- How does your hand work?
- What parts of your body must work together to move your hand?
- How do humans rely on robots?
- What can robots do that a human cannot?
- Take a look at the photographic instructions. What materials will you need for this adventure?
Making the Fingers
- Take a straw and the scissors. Creating the notches can be dangerous, so it might be worth asking Scouts to take their time and do this in advance with a parent!
- Cut three aligned notches in the straw using scissors or a hole-punch to create a finger joint. The notch should be almost half-way through the straw. If you notch too deeply, the finger will not have enough strength to straighten after it was retracted. It is best to keep the holes lined up along a single line of the straw. If the holes curve around the straw, the finger will twist instead of closing on itself when the string is pulled.
- Pass a string through the straw. Tape the string to the "pad" of your straw finger on the same side as the holes. The pad of your finger will be the end that you're using to pick things up - the opposite end from where your cup will be.
- Test each finger as you go. How many fingers will you build?
Making the Palm
- Arrange the fingers on a cup to form a hand and tape them in place. You can wrap the tape around the cup a few times to add some support.
- To increase the strength of the hand, you can use two cups. Add a bit of glue between the cups to stick them together.
Making the Arm
- You will need an arm to support the load on the hand. Glue or tape a wood dowel, cardboard tube or an old broom handle to the bottom of the cup.
- Organize the finger controls to allow operation of the hand and fingers. Practice with the robotic hand to “train” it to perform certain functions such as closing onto an object. Games
Speed Game –
- Place various objects on a table and stand back. Use your robotic hand to reach the objects and move them from one table to another. This can be a timed activity, a race or part of a relay.
Strength Game –
- Try lifting objects of increasing weight. How strong is your hand? The design of the hand will impact how much mass it can lift. Why did some fail, while others showed great strength?

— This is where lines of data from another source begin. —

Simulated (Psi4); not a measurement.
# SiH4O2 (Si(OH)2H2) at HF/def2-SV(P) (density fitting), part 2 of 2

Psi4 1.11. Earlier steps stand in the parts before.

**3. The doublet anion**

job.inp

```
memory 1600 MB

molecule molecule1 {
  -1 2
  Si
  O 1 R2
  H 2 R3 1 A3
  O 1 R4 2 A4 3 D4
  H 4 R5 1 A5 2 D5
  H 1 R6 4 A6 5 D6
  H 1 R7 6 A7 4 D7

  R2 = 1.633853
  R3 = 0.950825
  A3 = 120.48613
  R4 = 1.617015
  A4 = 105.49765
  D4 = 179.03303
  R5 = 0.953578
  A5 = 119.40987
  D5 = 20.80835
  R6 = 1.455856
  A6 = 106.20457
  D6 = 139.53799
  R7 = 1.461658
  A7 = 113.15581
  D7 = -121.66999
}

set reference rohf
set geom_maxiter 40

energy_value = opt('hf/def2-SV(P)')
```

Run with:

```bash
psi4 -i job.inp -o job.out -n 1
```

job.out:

- What do you know now that you did not know before?
- The hand works just like your own.
- How is your robotic similar to your own hand?
- How is it different?
- How did you find working with the hand?
- How could a robotic hand like this help someone you know?
- What elements of STEM were in this Adventure? Science? Technology? Engineering? Mathematics?
- What did you like about this Adventure? What did you not like? How would you do this Adventure differently?
Remember to submit your activities on our Scouts for Sustainability Take Action Map
- Adhesive tape or glue
- Scissors and hole punch
- Copies of the step by step guide
- Objects that can be moved with the hand (different shapes and different weights, e.g. empty pop cans, small toy balls, small toys, etc.)
For Each Person:
- At least 2 m of string
- 10 plastic straws with vertical lines. The lines guide where the holes should be punched. The straws should pop back in to place after they have been bent.
- Two plastic or paper cups
- Wood dowel or old broom handle for the arm
Keep it Simple
- Start with a pair of tongs – try picking up objects of different sizes. How does using tongs to pick something up compare to using your hands?
Take it Further
- Learn about the Canadarm and how it is similar to the robotic hand you built. What would you build for the space station? How would your invention help the space station?